10-Year Treasuries Yield Their Lowest in 11 Months

The S&P 500 Index closed at 1909.78, -2.13 points or -0.11%, after struggling to hold onto gains late in the session. The index is higher by 3.32% on the year. The bigger story today is the 10-year Treasury yield, which closed at 2.438%; its lowest level in over 11 months. Bond yields and prices have an inverse relationship (i.e. as yields fall, prices rise).

It is commonly thought that equity markets and fixed income markets should move in opposite directions. As such, many are suggesting that Treasury yields are indicating a forthcoming equity market correction. Sometimes, this relationship is true. However, U.S. financial markets are currently distorted by the ongoing purchases of the FOMC known as QE3.

There are two dynamics to consider when thinking about yields: Level and Trend. Lower yields (e.g. Level), as opposed to higher yields, are stimulative to the economy; primarily because they will generate increased loan demand (all else being equal). Higher yields–again, all else being equal–will reduce that loan demand. Falling rates (e.g. Trend), on the other hand, are an indication that there is not (yet) enough demand in the system. In other words, growth is slowing and/or expected to slow.

The Bureau of Economic Analysis will release its second estimate of Q1 GDP on Thursday, May 29. The BEA previously estimated that the U.S. economy grew at 0.1% in the first quarter of this year–a palty growth statistic for which analyst estimates were far too high. The consensus has since revised its estimate of Q1 GDP to -0.7%, indicating the economy contracted in Q1 2014. Their estimates for Q2 2014 GDP are once again nearing 3.0%, but those estimates are also likely to be too high. The BEA will release its advance estimate of Q2 growth on July 30th.

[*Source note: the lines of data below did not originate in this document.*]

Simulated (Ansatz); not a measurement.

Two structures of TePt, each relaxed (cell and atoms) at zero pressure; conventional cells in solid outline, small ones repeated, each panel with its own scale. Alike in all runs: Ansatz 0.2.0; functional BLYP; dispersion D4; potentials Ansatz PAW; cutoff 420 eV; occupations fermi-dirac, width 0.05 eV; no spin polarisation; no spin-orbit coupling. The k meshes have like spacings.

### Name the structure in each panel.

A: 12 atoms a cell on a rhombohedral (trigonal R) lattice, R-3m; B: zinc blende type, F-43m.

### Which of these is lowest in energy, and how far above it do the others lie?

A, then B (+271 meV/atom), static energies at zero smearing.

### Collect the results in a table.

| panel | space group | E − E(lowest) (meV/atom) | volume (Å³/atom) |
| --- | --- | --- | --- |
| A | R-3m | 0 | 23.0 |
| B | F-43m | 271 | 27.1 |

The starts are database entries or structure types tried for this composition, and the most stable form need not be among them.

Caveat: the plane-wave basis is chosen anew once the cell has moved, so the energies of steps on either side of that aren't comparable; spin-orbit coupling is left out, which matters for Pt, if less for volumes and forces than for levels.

The big picture is that the U.S. is still in a deleveraging process and stimulative measures by the Federal Reserve are not effective on a permanent basis. And five-plus years of a near-zero Fed Funds rate and multiple rounds of quantitative easing nearly fits that “permanent basis” definition. These measures have not generated the economic growth of the mid-2000s. Instead, these measures created a scenario in which investors and businesses seek out other avenues to invest capital: equity markets. We are once again faced with an equity market that is dislocating from the underlying economy, but low interest rates will only contribute to this perverse feedback loop.

The conclusion is that equity markets will be constrained to the upside because of the weak underlying economic conditions, but bolstered by the Fed’s easy money policies. Investors should expect equity markets to continue to plateau.